C++0x template function object inference

Question

I'm a Scala/Java programmer looking to reintroduce myself to C++ and learn some of the exciting features in C++0x. I wanted to start by designing my own slightly functional collections library, based on Scala's collections, so that I could get a solid understanding of templates. The problem I'm running into is that the compiler doesn't seem to be able to infer any type information for templated function objects.

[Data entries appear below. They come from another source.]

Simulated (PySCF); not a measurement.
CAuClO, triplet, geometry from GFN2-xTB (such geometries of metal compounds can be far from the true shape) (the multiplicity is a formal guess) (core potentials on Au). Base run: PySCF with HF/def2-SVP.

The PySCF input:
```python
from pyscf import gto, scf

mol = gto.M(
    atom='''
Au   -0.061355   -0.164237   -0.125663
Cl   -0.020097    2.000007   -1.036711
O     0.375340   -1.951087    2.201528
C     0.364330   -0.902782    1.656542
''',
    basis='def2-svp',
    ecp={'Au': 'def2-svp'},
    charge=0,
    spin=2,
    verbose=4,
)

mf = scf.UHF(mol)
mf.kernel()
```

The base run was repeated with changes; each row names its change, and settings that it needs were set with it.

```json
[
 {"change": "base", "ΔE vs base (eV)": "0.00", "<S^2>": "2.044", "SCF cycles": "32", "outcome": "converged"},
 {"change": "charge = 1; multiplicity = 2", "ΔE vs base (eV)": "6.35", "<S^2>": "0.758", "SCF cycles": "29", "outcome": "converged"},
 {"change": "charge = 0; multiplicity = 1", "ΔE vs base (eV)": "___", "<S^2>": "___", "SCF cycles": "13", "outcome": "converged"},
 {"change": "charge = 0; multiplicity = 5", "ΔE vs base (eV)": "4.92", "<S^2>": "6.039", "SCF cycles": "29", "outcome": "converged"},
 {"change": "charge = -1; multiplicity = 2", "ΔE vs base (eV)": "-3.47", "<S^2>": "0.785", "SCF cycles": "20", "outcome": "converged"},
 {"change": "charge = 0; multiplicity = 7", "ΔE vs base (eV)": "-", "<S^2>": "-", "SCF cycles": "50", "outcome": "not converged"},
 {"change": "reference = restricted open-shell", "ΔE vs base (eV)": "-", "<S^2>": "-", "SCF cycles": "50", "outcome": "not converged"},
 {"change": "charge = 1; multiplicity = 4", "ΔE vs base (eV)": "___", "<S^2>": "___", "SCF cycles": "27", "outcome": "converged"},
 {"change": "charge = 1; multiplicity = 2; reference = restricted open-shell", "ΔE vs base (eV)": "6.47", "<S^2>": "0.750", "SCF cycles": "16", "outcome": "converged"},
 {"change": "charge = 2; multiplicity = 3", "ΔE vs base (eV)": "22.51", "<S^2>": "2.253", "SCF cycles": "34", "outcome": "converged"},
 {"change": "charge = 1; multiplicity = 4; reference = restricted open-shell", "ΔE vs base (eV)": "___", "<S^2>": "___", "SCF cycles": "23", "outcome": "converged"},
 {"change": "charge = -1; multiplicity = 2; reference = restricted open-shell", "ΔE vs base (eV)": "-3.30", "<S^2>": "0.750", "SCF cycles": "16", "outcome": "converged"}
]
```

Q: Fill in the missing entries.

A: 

FC++ seems to have solved this using "Signatures". These seem really similar to the result_type typename, and I thought I would get this using the new function syntax. Can anyone suggest a way to do this sort of thing in C++0x, if it's possible, or at least explain how FC++ was able to accomplish this? Here's a snippet of code I was playing around with

#include <vector>
#include <iostream>
#include <algorithm>
using namespace std;

template<class T>
class ArrayBuffer {
private:
    vector<T> array;
public:
    ArrayBuffer();
    ArrayBuffer(vector<T> a) : array(a) {}

    template<typename Fn>
    void foreach(Fn fn) {
        for(unsigned int i = 0; i < array.size(); i++) fn(array[i]);
    }

    template<typename Fn>
    auto map(Fn fn) -> ArrayBuffer<decltype(fn(T()))> {
        vector<decltype(fn(T()))> result(array.size());
        for(int unsigned i = 0; i < array.size(); i++) result[i] = fn(array[i]);
        return result;
    }
};

template<typename T>
class Print {
    public:
    void operator()(T elem) { cout<<elem<<endl; }
};

template<typename T>
class Square{
public:
    auto operator()(T elem) -> T {
        return elem * elem;
    }
};

int main() {
    vector<int> some_list = {5, 3, 1, 2, 4};
    ArrayBuffer<int> iterable(some_list);
    ArrayBuffer<int> squared = iterable.map(Square<int>()); // works as expected
    iterable.foreach(Print<int>()); // Prints 25 9 1 4 16 as expected
    iterable.foreach(Print()); // Is there a way or syntax for the compiler to infer that the template must be an int?
    ArrayBuffer<int> squared2 = iterable.map(Square()); // Same as above - compiler should be able to infer the template.
}

Answer 1

You can make the operator() a template too

class Print {
    public:
    template<typename T>
    void operator()(T elem) { cout<<elem<<endl; }
};

Then you can pass Print(). For passing arguments like in ArrayBuffer<decltype(fn(T()))> I recommend using declval, so you could also work with non-default constructible T

ArrayBuffer<decltype(fn(declval<T>()))>

Answer 2

You seem to be reinventing the C++ standard library. I'm not talking about your containers.
C++ is already pretty functionally equipped.

I think you're missing a few key points about the C++ standard library.

• It is Generic first and Object Oriented second.
  If an algrithm can be implemented in a generic way it will not be included with the class.
  ArrayBuffer::foreach == std::for_each
ArrayBuffer::map == std::transform
• The standard algorithms work on iterators rather than complete containers. This is often missed by new C++ programmers because both Java and C# lack the concept. Iterators are more expressive/flexible than containers alone. Iterators are arguably the way to go. That said, Ranges are much more terse way to express iterators (a range is just paired iterators).

Here's an example of using C++ functionally. It's also a good example of why C# didn't use iterators. Though they are very powerful, their verbosity is intimidating to C#'s target audience. Java doesn't use iterators as they aren't Object Oriented and the language designers were really anal about that in the beginning.

struct Print
{
   template<typename T>
   void operator()( const T& t )
   { std::cout << t << std::endl; }
};

struct Squared
{
   template<typename T>
   T operator()( const T& t )
   { return t*t; }
};

int main()
{
   std::vector<int> vi;
   std::foreach( vi.begin(), vi.end(), Print());
   std::foreach( vi.begin(), vi.end(), [](int i){ std::cout<<i<<std::endl; } );

   std::vector<int> vi_squared;

   std::transform( vi.begin(), vi.end(), std::back_inserter(vi_squared), Squared() );
   // or
   vi_squared.resize( vi.size() );
   std::transform( vi.begin(), vi.end(), vi_squared.begin(), Squared() );
}